US Talks Human Rights With China
(FoxNews | Beijing | December 17, 2002)

A US delegation was in Beijing for human rights talks Monday amid appeals by activists to press China to release political prisoners and rescind a death sentence imposed on a Tibetan activist.

Assistant Secretary of State Lorne Craner, the chief State Department human rights official, told reporters the delegation hoped for a "very productive session." He didn't give any details and wouldn't answer questions.

The delegation arrived amid a flurry of high-level American visits to China this month by members of Congress and the commander of US forces in the Pacific. Accompanying Craner were Ralph Boyd, the US assistant attorney general for civil rights, and John V Hanford, III, the US ambassador for religious freedom.

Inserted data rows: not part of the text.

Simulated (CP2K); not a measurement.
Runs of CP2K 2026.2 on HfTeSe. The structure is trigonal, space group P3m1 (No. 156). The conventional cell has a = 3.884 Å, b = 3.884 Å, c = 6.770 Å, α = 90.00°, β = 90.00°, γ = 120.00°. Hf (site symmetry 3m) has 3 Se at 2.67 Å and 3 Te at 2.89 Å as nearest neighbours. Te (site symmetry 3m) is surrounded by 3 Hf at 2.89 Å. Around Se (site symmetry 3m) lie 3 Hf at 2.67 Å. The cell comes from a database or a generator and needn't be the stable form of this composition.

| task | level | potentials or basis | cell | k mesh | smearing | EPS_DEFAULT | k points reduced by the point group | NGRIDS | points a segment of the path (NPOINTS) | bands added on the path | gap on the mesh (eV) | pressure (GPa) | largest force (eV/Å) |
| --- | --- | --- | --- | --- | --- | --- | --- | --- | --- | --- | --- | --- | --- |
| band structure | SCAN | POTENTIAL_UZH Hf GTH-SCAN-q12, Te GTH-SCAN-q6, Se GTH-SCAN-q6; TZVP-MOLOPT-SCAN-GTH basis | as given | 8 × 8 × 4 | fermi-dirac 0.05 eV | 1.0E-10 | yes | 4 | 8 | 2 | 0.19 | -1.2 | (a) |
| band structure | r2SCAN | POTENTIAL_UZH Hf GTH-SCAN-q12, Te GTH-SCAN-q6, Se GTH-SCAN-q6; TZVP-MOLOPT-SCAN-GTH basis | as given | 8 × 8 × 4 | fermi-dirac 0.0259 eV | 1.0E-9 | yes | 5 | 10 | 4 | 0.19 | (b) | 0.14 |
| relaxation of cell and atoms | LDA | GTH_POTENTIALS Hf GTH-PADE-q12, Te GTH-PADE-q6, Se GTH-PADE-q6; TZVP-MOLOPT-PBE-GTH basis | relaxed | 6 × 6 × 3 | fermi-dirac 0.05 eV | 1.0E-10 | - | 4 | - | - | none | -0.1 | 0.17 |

Though China rejects criticism of its human rights record as interference in its affairs, it has carried on such dialogues with the United States, the European Union and other governments since the mid-1990s. Activists, however, complain that such contacts produce little, while muting official criticism.

Activists have called for Craner's delegation to press the communist government to agree to a firm timetable for improvements in a wide range of areas. They include releasing prisoners, stopping torture in Chinese prisons and ending a crackdown on independent churches and on Tibetan, Muslim and other ethnic activists.

Tibetan activists have appealed for Craner to take up the case of Lobsang Dhondup, a Tibetan who was sentenced to death Dec 2 in connection with a series of bombings in western China. Dhondup is an aide to Tenzin Deleg Rinpoche, a Tibetan Buddhist leader who received a suspended death sentence in the case.

Activists reject the trial as unfair, citing reports that the pair were denied lawyers and mistreated in detention. "These sentences, coming at this time, are an insult to the United States and our good faith efforts to discuss our human rights concerns with China in a constructive fashion," the Washington-based International Campaign for Tibet said in a letter to Craner, a copy of which was sent to reporters. After two days of talks in Beijing, Craner is to visit China's northwestern region of Xinjiang, where Beijing is trying to crush pro-independence sentiment among the Muslim Uighur minority.

The communist government has been accused of misusing the US-led anti-terrorism campaign to justify a crackdown on nonviolent activists who oppose Chinese rule in Xinjiang and Tibet. After rejecting earlier Chinese attempts to link its struggle in Xinjiang to the anti-terror campaign, Washington this year added a group cited by Beijing to its list of terrorist organizations.